What do you get when you combine an artistic kitchen crew with knowledgeable front-of-the-house staff in a relaxed yet refined establishment, with a little LCD Soundsystem and A Tribe Called Quest* thrown into the mix? You get Graham Elliot, one of Chicago’s most fun fine dining experiences. My sister and I had the pleasure of eating our way through their thoughtful new 15 course menu (with 4 additional small bites, introduced as gifts from the kitchen) along with wine pairings, launched just last night. What a wild ride!
What do you get when you combine low lighting and stark white plates? Crappy food photos. I wish the pictures were a fraction as good as the food tasted, but they give an idea of the playful nature of the plating of each dish.
It was a long, luxurious meal. 3 hours and 15 minutes, to be exact. Each course had many components, building layers of flavor, but none of the courses were more than a few bites. If I wrote about each and every course, it would take you 3 hours and 15 minutes just to digest the info, so here are the highlights, in the order in which we ate them.
Pillow Talk – The cocktail that I started with. Colleen and I couldn’t have loved this any more. A nearly slushy mix of Tito’s Vodka, Americano Cocchi, St. Germaine, and sparkling Gamay, it was fragrant, floral, sweet, and very deserving of the award the mixologist won from Tito’s. I would drink this all the time if it was acceptable to drink all the time.
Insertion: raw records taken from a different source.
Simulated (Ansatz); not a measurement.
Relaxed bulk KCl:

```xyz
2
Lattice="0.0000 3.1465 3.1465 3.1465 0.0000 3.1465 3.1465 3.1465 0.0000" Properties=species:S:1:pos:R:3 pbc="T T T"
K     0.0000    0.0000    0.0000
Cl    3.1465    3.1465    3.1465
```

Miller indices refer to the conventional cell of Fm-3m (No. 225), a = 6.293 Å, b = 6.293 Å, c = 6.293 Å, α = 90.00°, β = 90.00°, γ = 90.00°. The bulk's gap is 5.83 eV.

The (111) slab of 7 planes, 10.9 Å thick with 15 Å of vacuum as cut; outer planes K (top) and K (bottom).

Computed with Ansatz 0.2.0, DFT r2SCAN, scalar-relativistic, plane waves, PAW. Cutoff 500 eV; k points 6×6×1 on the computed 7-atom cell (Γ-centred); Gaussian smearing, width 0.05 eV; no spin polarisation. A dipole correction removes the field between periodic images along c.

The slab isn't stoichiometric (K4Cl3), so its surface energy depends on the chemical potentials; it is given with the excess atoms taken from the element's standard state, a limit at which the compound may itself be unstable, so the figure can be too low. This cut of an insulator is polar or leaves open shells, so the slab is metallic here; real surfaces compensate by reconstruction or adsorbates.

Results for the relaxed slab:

The only item that has consistently been on Graham Elliot’s menu since day one, and for good reason. This deconstructed salad is fun to look at, fun to eat, and packs all of the flavor of the classic salad into a few bites. The buttery brioche crouton (our server referred to it as a “Twinkie,” but that’s kind of insulting to the crouton) is filled with a creamy dressing. A tight bundle of crisp romaine rests on the crouton, and a filleted anchovy rides the wave of lettuce. It’s a fantastic riff on something you’ve eaten a million times in your life.
The octopus was cooked sous vide in chorizo fat, and served alongside both regular and dehydrated chorizo, and somehow the ocean flavor wasn’t lost. It’s a miracle! Saffron and fennel flavored the dish, and ultra thin grape slices add color and sweetness.
Trumpet mushrooms are inside and under the pasta. Fresh ricotta adds extra creaminess, and a perfectly runny quail egg and a sweet red wine reduction acted as sauces. Super decadent, this may have been Colleen’s favorite course of the night.
At this point, we’d consumed a good amount of wine. Before it got to the table, Colleen and I debated on whether this word is pronounced “turbo” or “turbot.” I won’t tell you who was right (because it wasn’t me), but it is in fact, “turbo.” The firm fish was cooked perfectly, and we both loved the silky cauliflower puree and champagne sauces. Super white, super chic, both in looks and in taste. Colleen joked that she liked how it was really full of turbo flavor. Again, lots of wine at this point.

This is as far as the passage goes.